First published on MSDN on Dec 15, 2007
As I wrote in my
previous post
, complex XML documents will produce multiple outputs when you're using the XML Source adapter. Most of the time it will be easier to pre-process your source file with XSLT to de-normalize it a bit. Reducing the number of outputs greatly simplifies your data flow.
Let's take the same XML document I used in the last example:
<extract date="2007-12-05">
<counters>
<counter category="dispatcher" name="server1">
<runtime>6</runtime>
<queue>3</queue>
<maxrequest>8</maxrequest>
<color>blue</color>
<host>
<name>svo2555</name>
<path>\\dispatcher</path>
<lastaccessed>2007-02-03</lastaccessed>
</host>
</counter>
<counter category="gateway" name="server1">
<runtime>1</runtime>
<queue>10</queue>
<maxrequest>10</maxrequest>
<color>purple</color>
<host>
<name>svo2555</name>
<path>\\gateway</path>
<lastaccessed>2007-02-03</lastaccessed>
</host>
</counter>
</counters>
</extract>
We want to flatten this out a bit using an XSL transform like this one (forgive my novice XSLT skills):
<xsl:stylesheet version="1.0" xmlns:xsl="
http://www.w3.org/1999/XSL/Transform">
<xsl:output method="xml" indent="yes"/>
<xsl:template match="/extract">
<xsl:variable name="extractDate" select="/extract/@date" />
<counters>
<xsl:for-each select="counters/counter">
<counter>
<extractDate><xsl:value-of select="$extractDate"/></extractDate>
<category><xsl:value-of select="@category"/></category>
<name><xsl:value-of select="@name"/></name>
<runtime><xsl:value-of select="runtime"/></runtime>
<queue><xsl:value-of select="queue"/></queue>
<maxrequest><xsl:value-of select="maxrequest"/></maxrequest>
<color><xsl:value-of select="color"/></color>
<hostName><xsl:value-of select="host/name"/></hostName>
<path><xsl:value-of select="host/path"/></path>
<lastaccessed><xsl:value-of select="host/lastaccessed"/></lastaccessed>
</counter>
</xsl:for-each>
</counters>
</xsl:template>
</xsl:stylesheet>
We'll apply the transform with an XML Task. Add one to your package, and open the editor. You'll want to change the Operation Type property to XSLT, set SaveOperationResult to true, and set all of the file connections.
Note, the Source should be your XML source document and the SecondOperand is your XSLT document.

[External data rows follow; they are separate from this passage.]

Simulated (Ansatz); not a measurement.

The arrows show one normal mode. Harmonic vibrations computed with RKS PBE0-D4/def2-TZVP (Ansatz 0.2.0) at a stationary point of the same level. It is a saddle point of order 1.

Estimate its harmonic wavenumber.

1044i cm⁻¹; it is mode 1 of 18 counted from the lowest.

The processed XML looks like this:
<?xml version="1.0" encoding="utf-8"?>
<counters>
<counter>
<extractDate>2007-12-05</extractDate>
<category>dispatcher</category>
<name>server1</name>
<runtime>6</runtime>
<queue>3</queue>
<maxrequest>8</maxrequest>
<color>blue</color>
<hostName>svo2555</hostName>
<path>\\dispatcher</path>
<lastaccessed>2007-02-03</lastaccessed>
</counter>
<counter>
<extractDate>2007-12-05</extractDate>
<category>gateway</category>
<name>server1</name>
<runtime>1</runtime>
<queue>10</queue>
<maxrequest>10</maxrequest>
<color>purple</color>
<hostName>svo2555</hostName>
<path>\\gateway</path>
<lastaccessed>2007-02-03</lastaccessed>
</counter>
</counters>
Add a Data Flow Task, and setup your XML source to use the processed XML document. You'll need to update/regenerate the schema for your document to account for the new format. Notice there is now only one output to deal with.